The Supreme Court has agreed to hear an appeal against a refusal to allow gardaí carry out a limited examination of a mobile phone seized from a journalist's home as part of an investigation into an alleged violent incident at a repossessed house in Co Roscommon.
The court agreed to hear the appeal after holding it raises important issues concerning the laws allowing the authorities obtain warrants to search journalists homes, and access to their equipment and phones.
The High Court had ruled in 2020 that gardaí could access calls, texts, social media messages, photos, videos and other information on the phone, taken from Emmet Corcoran's property, in December 2018.
That decision was overturned by the Court of Appeal in April.
Journalist privilege
In a decision that has implications for the protection of journalistic sources, and journalist privilege the three judge COA of Ms Justice Caroline Costello, Brian Murray and Aileen Donnelly quashed the warrant that allowed the Garda to search Mr Corcoran's home.
The COA held that the warrant was flawed because it was not satisfied that the rights of a journalist to protect their sources was properly taken into account before it was issued.
The COA also ruled that any material on the phone could not be used by gardaí as part of their investigation, and the phone must be returned to Mr Corcoran.
The Garda Commissioner applied to have its appeal against the CoA's decision heard by the Supreme Court.
In a written decision a three-judge panel of the Supreme Court agreed that it should determine the appeal on the grounds that it raises important issues of general public importance.
The panel consisting of the Chief Justice Donal O'Donnell, Mr Justice Peter Charleton, and Mr Justice Gerard Hogan said that the COA in what was a comprehensive judgment had considered it possible to resolve the case without deciding the issue whether Mr Corcoran's claims to withhold documentation or information was valid.

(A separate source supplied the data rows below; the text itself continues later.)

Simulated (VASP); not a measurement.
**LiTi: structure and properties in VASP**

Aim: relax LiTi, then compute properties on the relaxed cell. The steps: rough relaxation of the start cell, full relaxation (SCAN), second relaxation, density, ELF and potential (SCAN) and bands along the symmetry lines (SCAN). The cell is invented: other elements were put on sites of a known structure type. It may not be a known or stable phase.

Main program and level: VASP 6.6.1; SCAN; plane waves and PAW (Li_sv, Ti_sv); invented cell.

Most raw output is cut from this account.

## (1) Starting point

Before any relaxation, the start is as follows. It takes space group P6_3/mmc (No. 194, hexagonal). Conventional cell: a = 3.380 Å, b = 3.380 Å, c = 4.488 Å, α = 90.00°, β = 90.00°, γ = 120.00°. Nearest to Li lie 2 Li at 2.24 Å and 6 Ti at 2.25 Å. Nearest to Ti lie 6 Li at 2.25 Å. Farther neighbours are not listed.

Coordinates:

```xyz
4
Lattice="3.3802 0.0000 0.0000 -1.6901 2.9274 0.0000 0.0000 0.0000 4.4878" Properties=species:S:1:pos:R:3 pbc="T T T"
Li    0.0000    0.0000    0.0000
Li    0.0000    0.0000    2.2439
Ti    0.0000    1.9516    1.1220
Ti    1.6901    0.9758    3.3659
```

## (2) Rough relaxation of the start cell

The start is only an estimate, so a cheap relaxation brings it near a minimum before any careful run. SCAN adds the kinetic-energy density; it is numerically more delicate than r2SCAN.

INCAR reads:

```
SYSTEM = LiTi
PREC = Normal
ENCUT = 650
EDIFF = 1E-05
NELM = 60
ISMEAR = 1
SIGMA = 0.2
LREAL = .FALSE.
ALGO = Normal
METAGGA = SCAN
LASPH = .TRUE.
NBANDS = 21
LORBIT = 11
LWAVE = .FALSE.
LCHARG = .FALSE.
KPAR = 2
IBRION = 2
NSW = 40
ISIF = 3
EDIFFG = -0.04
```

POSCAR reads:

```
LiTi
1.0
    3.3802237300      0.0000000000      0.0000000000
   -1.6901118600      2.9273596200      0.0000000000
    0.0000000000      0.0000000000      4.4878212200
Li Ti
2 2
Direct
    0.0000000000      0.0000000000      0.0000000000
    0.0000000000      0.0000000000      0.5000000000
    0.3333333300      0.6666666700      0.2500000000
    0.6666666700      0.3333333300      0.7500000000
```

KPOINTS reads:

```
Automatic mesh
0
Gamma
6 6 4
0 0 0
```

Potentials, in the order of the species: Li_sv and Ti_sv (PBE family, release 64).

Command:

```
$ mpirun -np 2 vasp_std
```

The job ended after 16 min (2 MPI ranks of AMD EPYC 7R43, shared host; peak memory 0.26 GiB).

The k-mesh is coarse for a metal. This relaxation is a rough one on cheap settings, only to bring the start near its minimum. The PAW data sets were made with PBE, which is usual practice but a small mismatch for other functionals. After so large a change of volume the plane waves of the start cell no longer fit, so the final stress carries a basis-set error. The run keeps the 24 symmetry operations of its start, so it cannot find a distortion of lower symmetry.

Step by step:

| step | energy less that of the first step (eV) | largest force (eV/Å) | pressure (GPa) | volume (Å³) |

The CoA had decided the case on a narrower procedural ground.
The Supreme Court said that the Commissioner in seeking the appeal had argued that the case concerns the interaction between criminal investigations utilising search warrants and "so-called journalistic privilege" asserted by Mr Corcoran.
This matter, it was contended by the Commissioner, will apply to other criminal investigations, and specifically applications for search warrants before the District Court.
The issues raised in the case, namely the balance between the public interest and the investigation of serious crimes, and any claim of privilege, and the remedies available to courts to address these issues have not previously been addressed before the Supreme Court.
In these circumstances the Supreme Court held that the criteria had been met for it to hear and determine the Commissioner's appeal.
Mr Corcoran, represented by solicitor by Michael McDowell SC instructed by solicitor Donnacha Anhold, initiated judicial review proceedings shortly after the search of his home and seizure of his phone in April 2019 on foot of a search warrant issued by a District Judge in late 2018.
The phone was seized as part of a garda investigation into violence at a house in Falsk, Strokestown which had been repossessed in December 2018.
Following a tip-off, Mr Corcoran claimed he arrived at the scene of the property in Roscommon, where several vehicles were on fire, before gardaí and fire services arrived, and he shot some phone footage which was put on the Democrat’s website.
Before his phone was seized, Mr Corcoran, who invoked journalistic privilege some months earlier in relation to its contents, switched it off and refused to provide the PIN.
In the High Court Mr Justice Garrett Simons had refused to grant Mr Corcoran, the editor of The Democrat and his company Oncar Ventures Ltd orders quashing a search warrant forcing him to hand over his phone when gardai arrived at his Strokestown home.
Mr Justice Simons also ruled that the Gardai were not entitled to details of Mr Corcoran's contacts stored on the phone.
Mr Corcoran appealed the High Court's findings against him to the CoA. The Commissioner also appealed certain findings of Mr Justice Simons to that court.
In its decision overturning the High Court's key finding the CoA said the issues raised in the case are complex but added that the right not to disclose journalistic sources is a constitutionally guaranteed right, albeit one which is not absolute.
A date for the hearing of the appeal Supreme Court will be fixed later this term.